Does shelve write to disk on every change?

Question

I wish to use shelve in an asyncio program and I fear that every change will cause the main event loop to stall.

While I don't mind the occasional slowdown of the pickling operation, the disk writes may be substantial.

Every how often does shelve sync to disk? Is it a blocking operation? Do I have to call .sync()?

If I schedule the sync() to run under a different thread, a different asyncio task may modify the shelve at the same time, which violates the requirement of single-thread writes.

Answer 1

shelve, by default, is backed by the dbm module, in turn backed by some dbm implementation available on the system. Neither the shelve module, nor the dbm module, make any effort to minimize writes; an assignment of a value to a key causes a write every time. Even when writeback=True, that just means that new assignments are placed in the cache and immediately written to the backing dbm; they're written to make sure the original value is there, and the cache entry is made because the object assigned might change after assignment and needs to be handled just like a freshly read object (meaning it will be written again when synced or closed, in case it changed).

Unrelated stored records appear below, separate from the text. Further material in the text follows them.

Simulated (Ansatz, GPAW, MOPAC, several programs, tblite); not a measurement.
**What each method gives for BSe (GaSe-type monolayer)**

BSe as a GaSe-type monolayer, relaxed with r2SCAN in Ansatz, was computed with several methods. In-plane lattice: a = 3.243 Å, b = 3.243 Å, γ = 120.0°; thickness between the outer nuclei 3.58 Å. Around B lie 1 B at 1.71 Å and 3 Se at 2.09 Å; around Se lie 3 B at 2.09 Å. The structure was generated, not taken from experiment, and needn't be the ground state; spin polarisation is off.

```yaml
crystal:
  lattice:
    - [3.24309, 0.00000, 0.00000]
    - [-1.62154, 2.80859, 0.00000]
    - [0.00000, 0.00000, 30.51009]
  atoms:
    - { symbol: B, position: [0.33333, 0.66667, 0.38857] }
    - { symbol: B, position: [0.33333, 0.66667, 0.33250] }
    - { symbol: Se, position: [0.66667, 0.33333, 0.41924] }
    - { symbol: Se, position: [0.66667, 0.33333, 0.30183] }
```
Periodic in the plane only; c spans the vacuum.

While it's possible some implementation of the underlying dbm libraries might include some caching, AFAICT, most do try to write immediately (that is, pushing data to the kernel immediately without user-mode buffering), they just don't necessarily force immediate synchronization to disk (though it can be requested, e.g. with gdbm_sync).

writeback=True will make it worse, because when it does sync, it's a major effort (it literally rewrites every object read or written to the DB since the last sync, because it has no way of knowing which of them might have been modified), as opposed to the small effort of rewriting a single key/value pair at a time.

In short, if you're really concerned about blocking writes, you can't use unthreaded async code without potential blocking, but said blocking is likely short-lived as long as writeback=True is not involved (or as long as you don't sync/close it until performance considerations are no longer relevant). If you need to have truly non-blocking async behavior, all shelve interactions will need to occur under a lock in worker threads, and either writeback must be False (to avoid race conditions pickling data) or if writeback is True, you must take care to avoid modifying any object that might be in the cache during the sync/close.

Answer 2

It writes to disk every time you update the shelve object itself. So if you do

shelf[key] = something

or

shelf.update(somedict)

it will write to the file.

However, if there are mutable values in the in the dictionary, modifying them will not trigger a write to the file. Objects in Python don't have any reference back to the containers that reference them, so there's no way for the shelve object to detect those changes and write the file. If you need to support mutable values in the dictionary, you should use the writeback=True option when creating the shelve, to create an in-memory cache; the file will then be updated whenever you sync() or close().